Grammatical Features

Linguistic Features of the Germanic Languages

Lecture 4

The Proto-Germanic and the Old Germanic Languages were SYNTHETIC, i.e. the relationships between the parts of the sentience were shown by the forms of the words rather than by their position in the sentence or by auxiliary words.

 

The grammatical forms of the words were built by means of:

1. Suppletion (inherited from Indo-European) – the usage of 2 or more different roots as forms of one and the same word:

Part of Speech Indo-European Non-Germanic Languages Germanic Languages
Italian русский English German
Personal Pronouns io, mio, mi/me я, меня, мне I, my, mine, me ich, mich, mir
Adjectives buono, migliore, ottimo хороший, лучше, лучший good, better, best gut, besser, bester
Some Verbs essere, sono, e`, ero, saro`, etc. есть, был, будет be, is, are, am, was, were sein, bin, ist, sind, war, gewesen, etc.

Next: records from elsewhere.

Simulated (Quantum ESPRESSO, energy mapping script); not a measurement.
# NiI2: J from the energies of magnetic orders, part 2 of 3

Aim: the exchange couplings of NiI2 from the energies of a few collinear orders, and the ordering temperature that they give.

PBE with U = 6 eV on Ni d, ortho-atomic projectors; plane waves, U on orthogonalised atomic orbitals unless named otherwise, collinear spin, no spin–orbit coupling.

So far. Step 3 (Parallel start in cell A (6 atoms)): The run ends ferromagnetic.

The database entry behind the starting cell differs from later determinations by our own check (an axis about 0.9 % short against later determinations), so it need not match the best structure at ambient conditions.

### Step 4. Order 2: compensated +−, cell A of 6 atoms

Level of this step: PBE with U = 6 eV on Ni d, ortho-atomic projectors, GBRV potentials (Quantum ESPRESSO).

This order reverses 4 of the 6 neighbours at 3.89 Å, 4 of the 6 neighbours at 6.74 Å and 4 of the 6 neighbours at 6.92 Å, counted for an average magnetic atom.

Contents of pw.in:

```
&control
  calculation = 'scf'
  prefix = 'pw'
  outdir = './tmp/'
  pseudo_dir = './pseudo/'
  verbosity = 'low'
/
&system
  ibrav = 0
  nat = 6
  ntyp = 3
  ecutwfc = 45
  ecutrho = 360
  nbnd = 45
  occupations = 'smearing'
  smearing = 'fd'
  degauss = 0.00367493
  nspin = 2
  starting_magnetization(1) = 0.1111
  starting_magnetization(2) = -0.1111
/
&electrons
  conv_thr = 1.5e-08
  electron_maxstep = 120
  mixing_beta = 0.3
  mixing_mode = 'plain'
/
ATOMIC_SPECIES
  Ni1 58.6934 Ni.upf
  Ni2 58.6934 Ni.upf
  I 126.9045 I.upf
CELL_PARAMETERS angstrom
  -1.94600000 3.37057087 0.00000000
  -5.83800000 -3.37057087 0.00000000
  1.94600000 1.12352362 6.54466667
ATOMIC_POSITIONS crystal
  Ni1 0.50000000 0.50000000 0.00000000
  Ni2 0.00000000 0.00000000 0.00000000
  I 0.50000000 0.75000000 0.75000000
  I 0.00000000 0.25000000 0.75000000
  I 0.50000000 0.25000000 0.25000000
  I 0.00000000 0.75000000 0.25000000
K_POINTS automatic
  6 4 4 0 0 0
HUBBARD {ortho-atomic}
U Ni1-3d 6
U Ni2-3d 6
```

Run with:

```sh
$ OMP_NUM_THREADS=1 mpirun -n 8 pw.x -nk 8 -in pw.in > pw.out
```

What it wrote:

2. Inflections(inherited from Indo-European) – though in the Germanic languages inflections were simpler and shorter than in other Indo-European languages.

Let’s take the system of declensionsas an example.In PG it was well-developed but in the Old Germanic languages, due to the stress that was fixed on the root and the weakening of the end of a word as a result, the declensions started to disappear. While the nouns and adjectives still preserved stem-suffixes, they had declensions but once the stem suffixes started to weaken and disappear, the declensions were lost as well and the endings were simplified and got fewer:

 

Word Structure
PG mak-oj-an root + stem-suffix(word-deriv.) + gram. ending(form-marker)
Old Germanic Languages mac-ian stem(root melted with stem-suffix) + gram. ending

 

3. Sound Interchange –the usage of interchange of vowels and consonants for the purpose of word- and form-building (e.g.: English: bear – birth, build – built, tooth – teeth; German: gebären – Geburt)

Ablaut/Vowel Gradation – an independent vowel interchange, unconnected with any phonetic conditions (phonetic environment/surrounding) used to differentiate between grammatical forms of one and the same word. The Germanic ablaut was consistently used in building the principle forms of strong verbs.

Jacob Grimm has subdivided all the verbs into two groups according to the way they build their principle forms:

 

  Strong Verbs (irregular) Weak Verbs (regular)
called so because they have preserved the richness of forms since the time of Proto-Germanic called so because they have lost their old Proto-Germanic forms and acquired new ones
form-building vowel interchange + gram. ending suffix –d/t (a Germanic invention!!!)
E.g. OE reisan – rais – risum – risans macian – macode - macod
  cepan – cepte - cept
ModE rise – rose - risen make – made – made
  keep – kept – kept

H/w:1. Ex. 7-8, on p. 49 in “История английского языка” by Т.А. Расторгуева (copies).